Third in a series.
I’ve made the case that we lack an account of what makes a social space a “public” space, and that this lacuna in our thinking helps explain two persistent problems that the faith and work movement has long wrestled with: failure to theologize well the particular kinds of social spaces in which most people do most of their work (business, government, etc.), and vocation-related blind spots in our theologies of the home and church. As promised, in this post I’ll propose a definition of publicness. And I’ll suggest why I think we have lacked such a definition – it seems to me that once we see what publicness is, it becomes clear why we have lacked an account of it.
So far I have spoken of “public spaces” in contrast to the home and church, but I have also pointed out that we lack a satisfactory account of why those particular spaces would be considered non-public while others are public. My definition of publicness will hopefully be plausible because it explains the conventional distinction (home and church not public, other spaces public) without requiring us to make any other, potentially arbitrary distinctions.
I propose that the special intimacy of the family and the shared religious commitments of the church bond their members in uniquely strong ways not found in other forms of social organization. These bonds are both especially disruptive (even traumatic) to form, and especially powerful once formed. To become part of a family (by birth, marriage, adoption, etc.) or to convert to a new religion involves a fundamental change in identity that is not involved in joining oneself to any other social institution.
It is these especially powerful bonds that cause the home and church to be non-public. I can change schools, employers, cities, sports teams, etc. without anything like the same level of transformative action. Even where other organizations create powerful forms of intimacy among members (e.g. military units, fraternal societies or artistic communes) or create especially sharp divisions with non-members (e.g. political parties, activist organizations or economic interest groups), they do not create such a profound spiritual division between their members and the rest of society as is created by church and family bonds.
Yes, even changing political parties in this highly polarized atmosphere is not as traumatic as, say, getting married. Here I speak from experience; I have converted to Christ as an adult, gotten married, and quit my lifelong political party in pubic protest – and as big a deal as the third of these was, it was not on anything like the same plane as the first two.
Here I need to inflict upon you a paragraph of fussy methodological throat-clearing about what we mean by “the church.” First, it’s obvious that switching between local churches is not traumatic in the same way that converting to Christianity is. What makes “the church” non-public is the boundary between Christians and non-Christians. All local churches are on the same side of the boundary, so you can move from church to church without trauma; yet this same fact also means all local churches are non-public institutions. (That you cannot move from family to family in the same way illustrates how different the family and the church are despite their both being non-public.) Second, because what counts for purposes of classifying social spaces is the shared religious commitment, parachurch organizations are part of “the church” in this sense; they are sociologically “the church” even if they are not ecclesiologically “the church.” Indeed, any organization that is both formally and informally shaped by a shared religious commitment, such as a business explicitly run on Christian principles, would be part of the “sociological church” in this sense.

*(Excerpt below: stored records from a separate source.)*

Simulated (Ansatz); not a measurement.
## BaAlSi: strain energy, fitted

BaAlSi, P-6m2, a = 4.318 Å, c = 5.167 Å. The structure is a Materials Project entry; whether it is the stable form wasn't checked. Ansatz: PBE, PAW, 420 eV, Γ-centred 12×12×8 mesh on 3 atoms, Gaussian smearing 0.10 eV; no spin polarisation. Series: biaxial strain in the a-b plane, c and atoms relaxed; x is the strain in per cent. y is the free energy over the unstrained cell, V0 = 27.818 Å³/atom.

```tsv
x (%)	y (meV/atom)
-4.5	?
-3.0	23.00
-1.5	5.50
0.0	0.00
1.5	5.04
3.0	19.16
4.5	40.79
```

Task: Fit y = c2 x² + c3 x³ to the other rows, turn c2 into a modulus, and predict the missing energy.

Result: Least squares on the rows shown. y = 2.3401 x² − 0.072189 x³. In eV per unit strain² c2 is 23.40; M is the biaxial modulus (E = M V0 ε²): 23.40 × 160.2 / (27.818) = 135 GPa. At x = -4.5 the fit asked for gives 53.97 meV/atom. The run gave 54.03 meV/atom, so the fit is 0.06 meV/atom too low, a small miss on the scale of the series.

My definition of public space would therefore be a space that is shared, at least in principle, among people who have different family affiliations and religious commitments. Another way of putting this is to say that a public space is one whose formal and informal structures incorporate no assumption of a shared family or religion among its members. Thus a business or school where everyone happens to be Christian, but that does not operate on Christian assumptions, is still “public” – and, in fact, if atheists or Muslims suddenly join the organization, that will not produce much important change in its institutional life. Whereas a business or school that formally and informally operates on Christian assumptions will be significantly challenged if non-Christians want to join. (That is not to say there are no ways of handling that challenge, it is only to note the distinction between two types of organizations.)
Note that this definition implies a continuum rather than a hard binary. Some organizations are very intentionally shaped by shared familial or religious assumptions and some are not at all shaped by such assumptions, but there are also many intermediate states. So organizations are not just “public” and “non-public” but may also be more public or less public. Hobby Lobby under David Green is less public than ServiceMaster under Bill Pollard, given that Green’s business principles make the Christian assumption more explicit and distinctively formative of the business environment than Pollards’. Yet Green’s Hobby Lobby might still be considered more public than, say, Dan Cathy’s Chik-Fil-A; and all of them are certainly in the category “public,” as compared to a local church.
The most important counterexample to my definition that I can see is our membership in our nations. To be a member of a nation forms a bond whose role in our identity is comparable to that of family and religion. To join a nation is an act comparable to joining a family or converting to a new religion. However, I think it will be agreed that the word “public” is universally used in such a way that nations are “public.” Thus it would be a sort of arbitrary thimble-rigging if we defined publicness in such a way that nations were non-public in the way families and religions are. I think we can justify this because in practice what we call our public life takes place almost entirely within nations rather than among them, and the basic terms of public life are structured by each nation’s social order. (I almost included “ethnic groups” alongside “nations,” but I think ethnic groups can be considered as included under the category of family given that most people are born into them and to join one from the outside is something like being adopted into a family.)
At this point I think we can see why we have inherited an intellectual structure that lacks an account of publicness. Until very recently, what we now call our public life – life that takes place in economic, political, educational, artistic and analogous kinds of spaces – was in fact structured on the assumption of a shared religion! Often formally and always informally, the default assumption was that mainline Protestant Christianity had a privileged status in defining the structure of public life. I mentioned last time that it was only in the early modern era that public life was firmly detached from assumptions of shared family structure; well, it is only in more advanced modernity that public life has become firmly detached from shared religious structure.
The shocking conclusion is that we are actually living in the midst of the invention of the public, at least in the sense that term has for us now. All societies have always had political space. In the classical world, the public was simply and solely the political. In the Middle Ages the church emerged as a distinct space, but the church was still “public” because of its interdependence with the state and performance of public functions. Now, the institutional structure (non-familial) and pluralism (non-coreligionist) of the modern world is bringing forth a new thing: a public life shared among people of different religions.